What a Good University Does
What a Good University Does
We are getting ready for commencement this week. Students are taking and faculty are grading final exams. By the middle of next week, students will be off to summer work, or missions, or camps, or study-travel tours–or taking more classes to catch up or get ahead. The pace will change, and most will take mental rest for a few days. Believe it or not, the last month of a university year is hectic, demanding, and exhausting. Saturday, May 9, about 400 students–bachelor’s and master’s candidates will walk across the stage to the cheers of their friends and families.
This last few weeks at Fresno Pacific we have had a host of events in the traditional undergraduate program–the annual honors convocation, a research fair, dinners or deserts for many departments, senior thesis presentations, musical performances, senior recitals, the mainstage play, championship tournaments. Everything comes to its conclusion and is celebrated. It is a wonderful time of the year, and the calendar is busy. We all wish we could get to more events than we can possibly attend.
It struck me this week that we had more than the usual events. Our students and faculty were engaged as well with political and social issues and hosted events to educate themselves and the broader public. One such event was the “Encouraging Care of Creation” conference to discuss sustainable agriculture, natural habitats, water shortages and air pollution. The faculty organizers invited speakers from throughout the region–specialists in technical fields and activists. A student group, Democracy Matters, hosted a showing of two films, Fahrenheit 9/11 and Fahrenhype 9/11 (including free food–always encourages student attendance). The students seem to have wanted discussion, and debate. I couldn’t be there, but wish I could have heard the conversation. We had discussed how to understand the problem of terrorism in the modern world the same week in a class I teach on the history of political theory. Some of the students involved were in that class.
And another student group, the Sunbird Conservatives, organized a day long conference attended by about 300, on the state of conservatism in California and in the US. Somehow they managed to get two congressman, local politicians, a radio personality, alumni, faculty members, and the nationally known commentator and classicist Victor Davis Hanson to speak or participate (truth in advertising–I gave a brief talk and serve as an advisor to the club). Along with some cheering and gnashing of teeth over the loss of conservative representation as a result the last election, there was a good deal of debate and disagreement about what conservatives think, why they have trouble agreeing, what is happening in the world today and what might be done about it.
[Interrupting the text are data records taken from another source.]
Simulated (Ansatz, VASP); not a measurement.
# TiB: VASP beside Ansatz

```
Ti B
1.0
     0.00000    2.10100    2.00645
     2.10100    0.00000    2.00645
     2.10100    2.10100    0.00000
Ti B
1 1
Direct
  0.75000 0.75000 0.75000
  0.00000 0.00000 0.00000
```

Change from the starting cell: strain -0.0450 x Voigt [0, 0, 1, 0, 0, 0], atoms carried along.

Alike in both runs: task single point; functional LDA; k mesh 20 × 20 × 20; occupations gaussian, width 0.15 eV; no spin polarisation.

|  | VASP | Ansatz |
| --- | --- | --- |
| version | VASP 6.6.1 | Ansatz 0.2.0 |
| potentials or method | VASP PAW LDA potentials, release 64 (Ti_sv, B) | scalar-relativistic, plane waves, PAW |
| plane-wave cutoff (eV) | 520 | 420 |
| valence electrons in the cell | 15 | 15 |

All of these events took place on the FPU campus. Students and professors, along with the public, listened, considered, discussed and debated. They put their energies behind their passions. They carried what they are working on in their courses out into the world they live in and will someday lead. They discussed ideas and needs using the intellectual tools and ethical sensitivities they have gained in their science, history, biblical studies, and literature and social science courses. FPU does not and should not, I believe, take official political positions, but neither should it ignore the issues of the day. Here three groups–students and professors– came together, planned, organized, and hosted events to continue the discussion of ideas about the state of our region, cities, churches and nation. They did this out of their sense of personal calling and as an offering to the public. All three were gifts to the university community.
This is what a good university does.